And it is very difficult to assume one type of specific recipe, if you will, for how these are being created in the real world. So simulations combined with Bayesian methodology, I think they put so much in the hands of you, the data scientist or statistician, to come up with meaningful answers in light of not knowing what is the real source of truth here. So, again, it's a great it's a great, you know, pseudo, you know, gateway to to that side of the world. And, yeah, I probably would have had a little better grades if I had something like Andrew as a professor, but we don't have that time machine yet, Mike. And, I dare say we ended up pretty well nonetheless, but, you know, hindsight is 2020.
[00:36:02] Mike Thomas:
I think so too, Eric.
[00:36:14] Eric Nantz:
And lastly on the show today, we're gonna talk about we referenced this a little bit last week, but we had the good fortune, both Mike and I, of attending the recent, shiny conference, 2024, that was held by Absalon. And our last highlight today is a little, very nice and insightful blog post that they had that they wrote earlier this week on their particular highlights from the conference. And trust me, as someone who's been on the other side organizing these type of events, it is always great to reflect back, and I think what they share is what I share as well.

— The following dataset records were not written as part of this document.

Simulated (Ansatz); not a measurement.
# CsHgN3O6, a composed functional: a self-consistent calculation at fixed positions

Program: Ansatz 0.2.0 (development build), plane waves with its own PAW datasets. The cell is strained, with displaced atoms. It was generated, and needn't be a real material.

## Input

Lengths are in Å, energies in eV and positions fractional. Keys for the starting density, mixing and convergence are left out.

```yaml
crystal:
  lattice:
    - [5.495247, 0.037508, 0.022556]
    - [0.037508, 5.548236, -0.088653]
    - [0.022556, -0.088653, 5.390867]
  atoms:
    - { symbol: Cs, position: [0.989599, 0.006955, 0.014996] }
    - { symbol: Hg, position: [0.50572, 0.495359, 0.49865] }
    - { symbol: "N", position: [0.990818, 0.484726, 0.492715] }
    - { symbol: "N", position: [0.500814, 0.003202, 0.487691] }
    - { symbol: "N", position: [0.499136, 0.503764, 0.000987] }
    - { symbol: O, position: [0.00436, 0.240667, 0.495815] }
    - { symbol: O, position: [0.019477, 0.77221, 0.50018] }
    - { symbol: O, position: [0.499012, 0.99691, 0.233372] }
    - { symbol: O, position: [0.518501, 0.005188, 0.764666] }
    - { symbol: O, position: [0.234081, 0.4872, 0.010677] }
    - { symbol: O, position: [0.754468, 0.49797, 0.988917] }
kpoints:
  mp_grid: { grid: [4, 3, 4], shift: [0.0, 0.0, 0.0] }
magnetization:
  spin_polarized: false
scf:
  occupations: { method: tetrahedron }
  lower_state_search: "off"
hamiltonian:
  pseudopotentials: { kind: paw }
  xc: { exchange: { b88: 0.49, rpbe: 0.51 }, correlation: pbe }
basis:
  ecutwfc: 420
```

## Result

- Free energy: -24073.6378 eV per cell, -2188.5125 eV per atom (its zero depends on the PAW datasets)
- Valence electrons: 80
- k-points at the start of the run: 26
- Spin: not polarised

The content that we saw at Shining Conf was absolutely amazing from top to bottom across many different spectrums of innovation on Shiny itself the respect to doing data for good, which is a track that was led by our good friend, John Harmon. And then our shiny life sciences track, I had the pleasure of leading that track and having a lot of great content as well and amongst much more about Shining and Enterprise as well. They first mentioned, you know, talk that we actually talked about in the highlights last week, the tailoring Shiny for modern users. There's a shout out here in the post about that. You gotta listen to last week's episode for our take on that particular talk.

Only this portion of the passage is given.